Multi threading have lock problem

I found that there was a lock between the multi-threads while launching the kernel to the GPU’s execution engine queue.

However, in the figure, while waiting for “max_pool_forward_nchw” and “generateWinogradTilesKernel” to obtain a lock, the checked kernel (sky blue kernel) first obtained the lock and completed the launch.

How is this possible?

Doesn’t the mutex queue follow the FIFO?

I don’t think details of kernel launch processing are specified anywhere.

Wouldn’t that be a bad idea if you wanted to enable out-of-order processing such as what you might have with CUDA streams?

I am using RTX Quadro 6000 and using multithreading to run Torchvision’s Densenet201, Resnet152, Alexnet, and vgg16 simultaneously on each thread.

In addition, that figure is at some point when my application is profiled through the Nsight system.

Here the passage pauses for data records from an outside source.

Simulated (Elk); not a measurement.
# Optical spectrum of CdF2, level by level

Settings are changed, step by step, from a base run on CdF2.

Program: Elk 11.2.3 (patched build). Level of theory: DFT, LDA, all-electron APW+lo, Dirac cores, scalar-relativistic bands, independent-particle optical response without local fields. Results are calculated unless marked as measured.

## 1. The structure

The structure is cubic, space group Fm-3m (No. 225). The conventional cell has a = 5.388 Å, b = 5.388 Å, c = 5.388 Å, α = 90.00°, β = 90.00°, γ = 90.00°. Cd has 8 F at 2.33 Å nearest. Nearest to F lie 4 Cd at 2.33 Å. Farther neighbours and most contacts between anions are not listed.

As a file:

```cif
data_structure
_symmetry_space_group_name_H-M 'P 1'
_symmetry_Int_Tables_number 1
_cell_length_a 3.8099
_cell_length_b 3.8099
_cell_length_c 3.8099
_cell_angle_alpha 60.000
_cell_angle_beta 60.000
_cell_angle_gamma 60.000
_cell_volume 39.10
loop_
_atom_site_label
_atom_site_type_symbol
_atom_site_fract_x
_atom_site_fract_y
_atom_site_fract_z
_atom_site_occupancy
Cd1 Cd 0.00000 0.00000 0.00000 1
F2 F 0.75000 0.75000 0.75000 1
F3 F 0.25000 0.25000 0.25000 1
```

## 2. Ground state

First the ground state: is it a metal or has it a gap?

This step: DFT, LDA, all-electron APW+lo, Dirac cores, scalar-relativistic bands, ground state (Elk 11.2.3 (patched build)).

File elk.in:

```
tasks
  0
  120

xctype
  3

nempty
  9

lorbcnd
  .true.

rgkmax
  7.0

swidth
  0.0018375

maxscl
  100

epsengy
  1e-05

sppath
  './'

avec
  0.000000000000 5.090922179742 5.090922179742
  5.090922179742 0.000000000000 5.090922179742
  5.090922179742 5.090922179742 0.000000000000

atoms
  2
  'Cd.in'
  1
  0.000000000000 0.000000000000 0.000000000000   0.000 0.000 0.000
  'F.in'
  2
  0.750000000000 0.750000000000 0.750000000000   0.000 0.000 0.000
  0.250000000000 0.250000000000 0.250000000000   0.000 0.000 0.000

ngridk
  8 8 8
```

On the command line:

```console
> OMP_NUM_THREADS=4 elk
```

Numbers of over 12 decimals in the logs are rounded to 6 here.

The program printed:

Only kernel launcher’s process is shown in the figure.

Regardless of kernel launch detail, only one kernel can be launched at a time per device.

In multithreading ,if one kernel is launching and another kernel requests launch, the kernel has to wait until it gets ‘mutex lock’.

Am I right?

What I’m curious about is the order of obtaining the ‘mutex lock’.

On the profiler, the longest-awaited kernel does not seem to be the first to get the ‘mutex lock’, but rather randomly gets the ‘mutex lock’ and launches the kernel.

Isn’t this the first-in-first-out?

That looks like “kernel launch detail” to me. I’m sure you can study and reverse-engineer some of it if you want. I’m not able to comment on it directly. As far as I know it is not specified.

If you observe that the longest waiting kernel somehow is not the next one to be processed, doesn’t that mean that FIFO is not a very good description of the process?

If I use MPS than multithreading, can I exclude these delays?